This year, location-based advertising is an estimated $21 billion industry, an industry constantly broadening its reach. According to the Times’ investigation, “At least 75 companies receive anonymous, precise location data from apps whose users enable location services to get local news and weather or other information… Several of those businesses claim to track up to 200 million mobile devices in the United States — about half those in use last year.”

Breaking Down the Benefits of Location-Based Marketing

It is clear that location-based marketing became so popular because it works. A Lawless Research survey of in-house and agency marketers using mobile marketing found 87 percent of the 700 respondents use location targeting—with a vast majority satisfied with the results. The main areas of impact that many agencies benefited from was a growth in customer base, with more 80 percent surveyed agreeing, and consumer engagement. According to the report, more than two-thirds of agencies surveyed use location data for targeting and 74 percent of respondents saw an increase in ROI from campaigns.
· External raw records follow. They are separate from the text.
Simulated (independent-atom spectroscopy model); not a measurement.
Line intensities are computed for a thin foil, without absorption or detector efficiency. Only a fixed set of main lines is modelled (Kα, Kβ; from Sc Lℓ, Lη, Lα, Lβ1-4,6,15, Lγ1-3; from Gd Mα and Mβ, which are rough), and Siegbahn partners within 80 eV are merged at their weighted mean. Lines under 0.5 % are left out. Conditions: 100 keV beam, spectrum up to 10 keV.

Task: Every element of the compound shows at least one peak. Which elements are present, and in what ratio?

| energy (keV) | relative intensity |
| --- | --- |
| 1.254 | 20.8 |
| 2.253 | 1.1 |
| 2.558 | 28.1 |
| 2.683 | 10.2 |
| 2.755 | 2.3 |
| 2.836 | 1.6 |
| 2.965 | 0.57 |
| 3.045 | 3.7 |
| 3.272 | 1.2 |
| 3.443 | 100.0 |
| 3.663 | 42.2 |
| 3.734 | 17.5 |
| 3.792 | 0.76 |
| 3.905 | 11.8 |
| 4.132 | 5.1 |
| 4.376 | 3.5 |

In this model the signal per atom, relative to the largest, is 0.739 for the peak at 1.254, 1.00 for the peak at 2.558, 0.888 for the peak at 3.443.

Personalization was also highlighted as an area of improvement regarding location-based advertising. One of the biggest challenges marketers face is finding the right advertisement for the right person. As much as someone may post about healthy eating online, if their location data shows they visit a fast food location three times a week, there could be far more effective ads that could be dispatched to a said person at the right time. Location-based marketing helps a brand and a marketing agency know the real person behind the phone screen– partly why 85 percent of respondents plan to use LBA for personalization in the next year.

Balancing Business with Privacy

Public outcry has been steadfast from consumers showing genuine concern for the future of their privacy, and the pressure has been felt across Silicon Valley. Companies like Apple have responded accordingly, implementing stricter guidelines for apps on its Store to gather location data. Transparency is imperative for this industry to continue to grow without regulatory obstruction, one that is certain to follow if the distrust divide is not resolved soon.